Albert Camus

On this date in 1913, Nobel Prize-winning writer Albert Camus was born in Mondovi, Algeria, to immigrant parents: a French father and a Spanish mother. After his father died during World War I in 1914, his family was left in extreme poverty. He excelled in athletics and academics and entered the University of Algiers to study, although a serious bout of tuberculosis cut short his studies. He joined the anti-fascist movement in 1934 but was soon expelled from the Algerian Communist Party as a “Trotskyist.”
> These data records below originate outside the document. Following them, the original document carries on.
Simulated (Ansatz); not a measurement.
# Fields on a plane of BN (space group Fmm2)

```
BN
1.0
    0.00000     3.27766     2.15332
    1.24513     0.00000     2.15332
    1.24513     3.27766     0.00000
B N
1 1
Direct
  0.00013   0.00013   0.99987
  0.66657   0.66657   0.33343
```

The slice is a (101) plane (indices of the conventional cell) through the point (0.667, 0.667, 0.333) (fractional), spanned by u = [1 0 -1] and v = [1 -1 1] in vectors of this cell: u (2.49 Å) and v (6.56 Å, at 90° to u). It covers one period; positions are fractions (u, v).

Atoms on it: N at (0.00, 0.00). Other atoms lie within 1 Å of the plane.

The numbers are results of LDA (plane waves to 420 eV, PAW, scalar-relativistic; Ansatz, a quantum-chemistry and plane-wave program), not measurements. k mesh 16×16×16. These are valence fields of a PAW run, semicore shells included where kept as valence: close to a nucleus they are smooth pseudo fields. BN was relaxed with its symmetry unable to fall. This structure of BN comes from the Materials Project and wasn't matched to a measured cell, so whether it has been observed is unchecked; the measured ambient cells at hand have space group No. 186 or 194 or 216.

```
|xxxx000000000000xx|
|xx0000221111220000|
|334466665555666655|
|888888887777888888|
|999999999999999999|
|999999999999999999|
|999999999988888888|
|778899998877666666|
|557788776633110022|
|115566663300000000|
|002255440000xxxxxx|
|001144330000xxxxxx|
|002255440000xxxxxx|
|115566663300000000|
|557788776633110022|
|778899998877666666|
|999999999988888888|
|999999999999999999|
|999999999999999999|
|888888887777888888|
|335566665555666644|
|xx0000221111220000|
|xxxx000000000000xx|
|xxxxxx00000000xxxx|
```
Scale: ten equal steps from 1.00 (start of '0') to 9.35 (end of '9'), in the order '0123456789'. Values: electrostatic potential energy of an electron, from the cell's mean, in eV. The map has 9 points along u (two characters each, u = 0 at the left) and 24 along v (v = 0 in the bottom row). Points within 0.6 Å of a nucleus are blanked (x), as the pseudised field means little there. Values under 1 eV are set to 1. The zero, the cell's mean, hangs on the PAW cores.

Camus wrote for a socialist paper in the late 1930s, chronicling the plight of the poor. In 1940 he went to Paris, fled after the German invasion, returned to Algeria, was advised to leave and at age 25 found himself back in Paris. Camus joined the Resistance and after liberation was a columnist for the newspaper Combat. Major writings include the essay “The Myth of Sisyphus” 1942, L’Etranger (The Stranger) 1942, La Peste (The Plague) 1947, which includes a priest character who insists a plague was sent as punishment from God, La Chute (The Fall) 1956 and L’Exile et le Royaume (Exile and the Kingdom) 1957, the year he won the Nobel Prize in Literature.

Camus was a pioneer of absurdist philosophy and literature and became a nonbeliever after being raised Catholic. He married Simone Hié in 1934. Soon after they divorced in 1940, he married  pianist and mathematician Francine Faure, who gave birth to twins Catherine and Jean in 1945. Camus died at age 46 in 1960 in an auto accident.